SALT LAKE CITY (AP) – Bill LeSeur would ski every weekend if he could.
But as chairman of the Metropolitan New York Ski Council he knows skiers nationwide will be re-evaluating how often, and where, they’ll be making ski trips this year because of the rising cost of fuel.
“I do know it’s going to affect the local trips up to New England from New York. The fear of course is that you’re looking at a good extra $1,000 to heat a house,” LeSeur said.
An uncertain economy, increasingly expensive airline tickets and the cost of heating a home this winter are expected to cut the nation’s leisure tourism growth in 2006 in half, according to a Travel Industry Association of America forecast released this month.
But in Utah, tourism leaders are optimistic the legislature’s decision to increase tourism advertising by more than 1,000 percent combined with record snowfalls the past two years will be enough to convince skiers that coming to Utah is one trip that shouldn’t be canceled.
“Most people who ski realize the importance in wanting to take that trip every year,” said Hilary Reiter, Ski Utah’s director of communications.
Count LeSeur among them.
He plans to come to Utah no matter what.
The stakes of luring tourists like him to Utah are high as ski resorts open this month.
Fewer tourists come to Utah in winter than any other season, but it’s the most lucrative time of year. Skiers fuel the largest segment of the state’s nearly $5 billion tourism industry.
Skiers spend about 176 percent more per trip, excluding travel costs, than the average Utah tourist, according to the Utah Office of Tourism.
Keeping them coming is critical to the survival of many communities.

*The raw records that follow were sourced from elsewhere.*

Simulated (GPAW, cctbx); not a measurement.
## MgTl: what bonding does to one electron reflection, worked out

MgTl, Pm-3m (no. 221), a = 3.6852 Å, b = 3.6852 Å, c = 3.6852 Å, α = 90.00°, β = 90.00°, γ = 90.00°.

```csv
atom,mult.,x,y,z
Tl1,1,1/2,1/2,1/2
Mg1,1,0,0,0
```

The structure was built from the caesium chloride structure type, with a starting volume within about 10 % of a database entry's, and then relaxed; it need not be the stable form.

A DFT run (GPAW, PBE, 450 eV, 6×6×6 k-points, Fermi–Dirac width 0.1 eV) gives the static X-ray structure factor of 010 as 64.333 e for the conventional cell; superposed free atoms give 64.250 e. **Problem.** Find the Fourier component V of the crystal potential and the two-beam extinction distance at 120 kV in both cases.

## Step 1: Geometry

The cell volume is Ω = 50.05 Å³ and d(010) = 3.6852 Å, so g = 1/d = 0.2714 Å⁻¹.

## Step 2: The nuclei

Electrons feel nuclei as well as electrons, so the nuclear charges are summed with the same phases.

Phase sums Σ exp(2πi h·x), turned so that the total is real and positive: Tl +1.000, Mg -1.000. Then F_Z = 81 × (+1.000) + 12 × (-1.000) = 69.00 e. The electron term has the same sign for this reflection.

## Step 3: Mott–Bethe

“It is our economy. … Surely as the auto industry is to Detroit, skiing is to Park City. We wouldn’t be here if it wasn’t for the ski product,” said Bill Malone, executive director of the Park City Chamber of Commerce and Visitors Bureau.
Tourism employs more than 110,000 Utahns and saves each household $462 in state and local taxes each year. But state leaders want a bigger share of the more than $550 billion tourists spend in the U.S.
The Park City chamber is one of the beneficiaries of $10 million in new state funding for out-of-state advertising that vaulted Utah from the bottom 10 of all state tourism budgets to the top 15.
It’s receiving $112,000 in matching funds to partner with the airport to expand television advertising in San Diego, Los Angeles and Chicago.
Utah’s top tourism feeder markets are in the western U.S., but it’s been losing its share of that market in recent years, said Leigh von Der Esch, director of the Utah Office of Tourism.
Now the state is fighting to regain that market and expand eastward and internationally, she said.
“Airline fuel on the price of a ticket is certainly a concern to us. But it works back and forth across the U.S. We’re getting the information out that maybe there’s savings in another area,” she said.
Domestic television advertisements are praising Salt Lake City International Airport for being within 60 miles of 11 ski resorts. Several resorts offer promotions where those who arrive at the airport and ski on the same day ski for free.
In Utah, nearly 80 percent of overnight skiers fly here, according to the Office of Tourism.
Like LeSeur, Malone believes drive-in destinations will suffer most from high fuel costs.
“People don’t take one ski trip a year. Take the East Coast consumer for us. They may go to Vermont or New Hampshire five times or six times and make one trip out West. I’m not sure whether they’re ready to give up that out west trip,” Malone said.
But some have considered it.
“As far as the airlines, we almost didn’t go (to Park City) this year because of the cost. One day it was $485, the next day it was $685,” said Gary Bucy, president of the Savannah, Ga., Ski Club.
Airline tickets are expected to increase 10 to 15 percent next year, said Terry Trippler, airline analyst for Cheapseats.com, during a conference call after the Travel Industry Association’s forecast was released.
For larger ski clubs, resorts are often willing to offer discounts they say help offset airfare.
One of the country’s largest ski clubs is the Tampa Bay Snow Skiers, with 2,500 members.
Ski resorts from all over the world come to Tampa, Fla., each September to sell discounted packages with the knowledge club members must fly wherever they go.
“Because we’re so big we’re able to get a really good deal,” said club president Toufic Moumne.
That often includes discounted lodging, lift tickets and meals, Moumne said.
Resorts also aren’t ignoring locals’ need for economic relief, said Laura Schaffer, director of public relations at Snowbird Ski Resort.
“We do all we can … to make it easy for them, whether it’s increasing bus trips up the canyons so people aren’t spending as much on gas or including bus fare with lift ticket prices,” Schaffer said.